To Fight Steel, One Must Become Steel

HIGH Zipping through a high-tech base as everything explodes around me.

LOW A boss that’s out of bounds and impossible to shoot.

WTF Your enemy in this mission: Meteorites!

It takes a lot of nerve to dive headfirst into a world as bizarre as the one DAEMON X MACHINA offers. Starting with one of the most jarringly dense opening cutscenes I’ve seen in ages, the game throws one bizarre twist after another at the player.

Here’s a precis – the moon exploded, wiping out most of life on Earth. Computer programs have attained sentience and use automated factories to crank out drones meant to finish the job started by the moon. A superintelligent computer leads the human effort to fight the AI threat, but a surprisingly large amount of the time, that entails pitting various mercenaries against one another at the behest of sinister conglomerates.

…Got it?

It’s a a great big mess that gets more confusing with each new character introduction and dialogue scene dropped into the middle of a deathmatch or boss fight. At the center of this maelstrom is the player, controlling a mute cipher whose only role is to be awesome at completing missions while all this craziness spins around them.

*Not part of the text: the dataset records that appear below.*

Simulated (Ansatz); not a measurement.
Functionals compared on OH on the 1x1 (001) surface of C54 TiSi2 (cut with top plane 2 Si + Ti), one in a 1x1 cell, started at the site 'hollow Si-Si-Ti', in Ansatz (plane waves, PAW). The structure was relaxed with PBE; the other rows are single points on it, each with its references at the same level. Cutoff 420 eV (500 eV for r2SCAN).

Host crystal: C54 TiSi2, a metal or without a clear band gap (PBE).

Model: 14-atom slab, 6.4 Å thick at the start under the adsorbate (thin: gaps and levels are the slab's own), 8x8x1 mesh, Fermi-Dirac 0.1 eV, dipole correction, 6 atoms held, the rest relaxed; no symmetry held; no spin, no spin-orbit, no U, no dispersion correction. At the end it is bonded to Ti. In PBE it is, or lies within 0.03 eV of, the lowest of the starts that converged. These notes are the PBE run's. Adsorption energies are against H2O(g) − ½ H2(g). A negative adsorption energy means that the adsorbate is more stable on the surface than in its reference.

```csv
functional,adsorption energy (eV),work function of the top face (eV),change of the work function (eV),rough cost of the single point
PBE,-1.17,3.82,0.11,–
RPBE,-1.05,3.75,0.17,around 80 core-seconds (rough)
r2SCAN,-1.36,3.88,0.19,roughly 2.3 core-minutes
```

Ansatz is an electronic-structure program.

A third-person shooter, DXM puts players in charge of a customizable mech with surprisingly intuitive controls and sets them loose on a chain of missions that will reveal the terrifying secrets of its world. I won’t lie, though, I was still puzzled about a few things after the credits rolled.

What is clear is that there’s a huge amount of variety in DXM‘s missions – they start simple with the player wiping out opposition in a variety of post-apocalyptic maps, but things quickly take a turn for the unusual. Several storyline missions will switch objectives midway through, with new foes turning up and new goals unlocking. There are even missions that completely upend the experience, with the player suddenly out of their mech and stealthing their way through a research facility, and ones where they find themselves dropped into the cockpit of an ultra-heavy battlemech, stomping around ruined cities while firing volleys of missiles and crushing tanks underfoot.

This unpredictable mission structure makes it a challenge to build the perfect mech loadout for any given assignment. If they’re told to destroy an enemy factory, for example, it makes sense to bring along bazookas and heavy ballistic missiles. But, what if quick-boosting mercenaries arrive to defend the facility after a couple of buildings have been wrecked? Hopefully the player packed some assault rifles and lock-on missiles as backup weapons, or it’s a trip back to the mission select screen to refit the mech.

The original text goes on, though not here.